Summer 2004 - Research Project: Reinforcement Learning

More and more test results are coming in, and they are not really what I hoped for. The tests with temperature T=15 have finished, as well as those with T=10 and higher values for lambda.
I graphed some of the results: we can see how little difference there is between lambda values (0.1 vs. 0.5), on episodes 1 to 1000 and 1000 to 70000. We can also see the same pattern for T=15, with lambda=0.1, 0.2 and 0.3.

There are a few interesting things to note:
* There is almost no difference between T=10 and T=15 (see graphs below)
* For some reason, lambda=0.6 does not work for either T=10 or T=15. lambda=0.5 works fast enough, but after a few days, not even a single trial for lambda=0.6 had finished.

The first part seems to indicate that there's something wrong other than the parameters T, lambda and so on. As more results come in, I see that T=20 is not learning anything either. The second part seems to indicate some sort of limit on the value of lambda. I can't see exactly what the agent is doing, but I'm under the impression that when the trace is kept too long, it completely warps the learning, and that the agent is probably going around in circles somewhere in a corner of the grid.

I think I may have figured out the problem. I tried running some tests with a higher reward, and the agent is performing much better. Only a few tests have finshed at this point, but for an increase of just 1000, I'm getting positive rewards for T=10, for which the rewards stagnated around -5000 with the smaller reward. I think my plan for the rest of this week and next week will be to see how increasing the reward affects the agent's learning.

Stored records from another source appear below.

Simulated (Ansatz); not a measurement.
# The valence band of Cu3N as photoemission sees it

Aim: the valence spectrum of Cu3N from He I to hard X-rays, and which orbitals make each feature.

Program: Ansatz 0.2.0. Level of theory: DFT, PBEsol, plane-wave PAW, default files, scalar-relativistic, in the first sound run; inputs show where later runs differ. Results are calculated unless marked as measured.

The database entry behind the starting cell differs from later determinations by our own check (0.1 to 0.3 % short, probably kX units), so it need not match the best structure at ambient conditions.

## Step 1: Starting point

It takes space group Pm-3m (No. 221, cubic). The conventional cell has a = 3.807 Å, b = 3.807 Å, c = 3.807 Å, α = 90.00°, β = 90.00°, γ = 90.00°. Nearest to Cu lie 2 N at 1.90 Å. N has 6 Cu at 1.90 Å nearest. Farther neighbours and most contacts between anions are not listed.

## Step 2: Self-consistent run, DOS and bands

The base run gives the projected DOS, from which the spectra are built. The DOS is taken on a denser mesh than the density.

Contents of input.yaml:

I also worked a bit more on my website this week. Just a little bit of tweaking, as well as changing the navigation system in the journal. So now, instead of no navigation, I have the nice bar with roman numerals before and after each journal entry, which allows you to go any other journal entry, or the main journal page. I think this is much better, since I myself don't get annoyed anymore having to press back all the time to double check what I wrote.